Project

General

Profile

Support #658

Weights, BHPS and USoc pooled

Added by Min Zhang almost 8 years ago. Updated over 7 years ago.

Status:
Closed
Priority:
Immediate
Assignee:
Category:
Weights
Start date:
11/17/2016
% Done:

100%


Description

Dear Support team,

I have two questions with weights. Our data is based on a sub-population (respondents whose parents had non-missing interview records on their parents, that is, respondents' grandparents), while BHPS and USoc are pooled together. We are using BHPS wave 1-18, USoc wave 1-5. We have read through both BHPS and USoc user guides and weights-related posts on this forum but could not find the best solution.

Our research is on social class and education.

1. Class:
I use non-missing social class variables at the last, or most recent, waves that respondents attended. For example, in the case in which the last wave that a respondent was interviewed was BHPS wave 12, the non-missing social class recode at BHPS wave 12 would be taken as the measure of social class. Say, if the record at BHPS wave 12 is missing but the one at BHPS wave 11 is non-missing, the social class variable at wave 11 would be taken as the measure of social class.

This means that our data is drawn from different waves of BHPS and USoc. Can you please suggest which weights serve the best for our purpose.

2. Education
We use the highest educational qualifications that respondents have ever achieved. Which weights should we use in this case?

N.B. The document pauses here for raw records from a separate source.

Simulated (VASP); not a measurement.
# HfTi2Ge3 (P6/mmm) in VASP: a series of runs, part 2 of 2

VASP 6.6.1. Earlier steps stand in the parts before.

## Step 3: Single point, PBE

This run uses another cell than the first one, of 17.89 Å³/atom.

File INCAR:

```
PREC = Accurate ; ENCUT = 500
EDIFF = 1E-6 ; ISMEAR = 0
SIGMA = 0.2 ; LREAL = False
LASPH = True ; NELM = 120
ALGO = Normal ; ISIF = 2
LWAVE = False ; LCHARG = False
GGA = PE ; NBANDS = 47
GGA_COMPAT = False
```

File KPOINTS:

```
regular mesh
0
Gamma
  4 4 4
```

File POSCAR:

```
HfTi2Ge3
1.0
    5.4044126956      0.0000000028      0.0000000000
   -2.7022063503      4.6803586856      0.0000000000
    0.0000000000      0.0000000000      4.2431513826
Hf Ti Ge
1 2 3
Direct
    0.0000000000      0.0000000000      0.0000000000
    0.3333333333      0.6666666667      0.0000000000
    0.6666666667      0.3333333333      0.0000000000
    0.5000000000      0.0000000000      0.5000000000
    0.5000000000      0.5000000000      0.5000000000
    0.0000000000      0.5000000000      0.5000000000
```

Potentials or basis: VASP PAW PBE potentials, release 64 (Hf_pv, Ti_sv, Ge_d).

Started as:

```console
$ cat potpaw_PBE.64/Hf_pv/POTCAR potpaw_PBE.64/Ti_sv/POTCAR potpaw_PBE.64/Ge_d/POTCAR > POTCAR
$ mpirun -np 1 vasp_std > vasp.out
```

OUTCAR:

We incorporated gender, birth cohort, age, race (a roughly binary white vs non-white variable though), regions and data sources (a binary BHPS vs USoc variable) as the control variables in our analyses. We also take into clustered errors using household ID. We wonder whether it is statistically acceptable if there are no perfect weights used in our analyses.

We highly appreciate your supports.

Best wishes.

#1

Updated by Min Zhang almost 8 years ago

I am sorry that I forgot to mention our data structure which may further complicate the questions regarding weights.
If a respondent has non-missing records on both maternal and paternal grandparents, this respondent would show up twice in the data. If a respondent has non-missing records on only one side, either maternal or paternal grandparents, this respondents would show up once in the data.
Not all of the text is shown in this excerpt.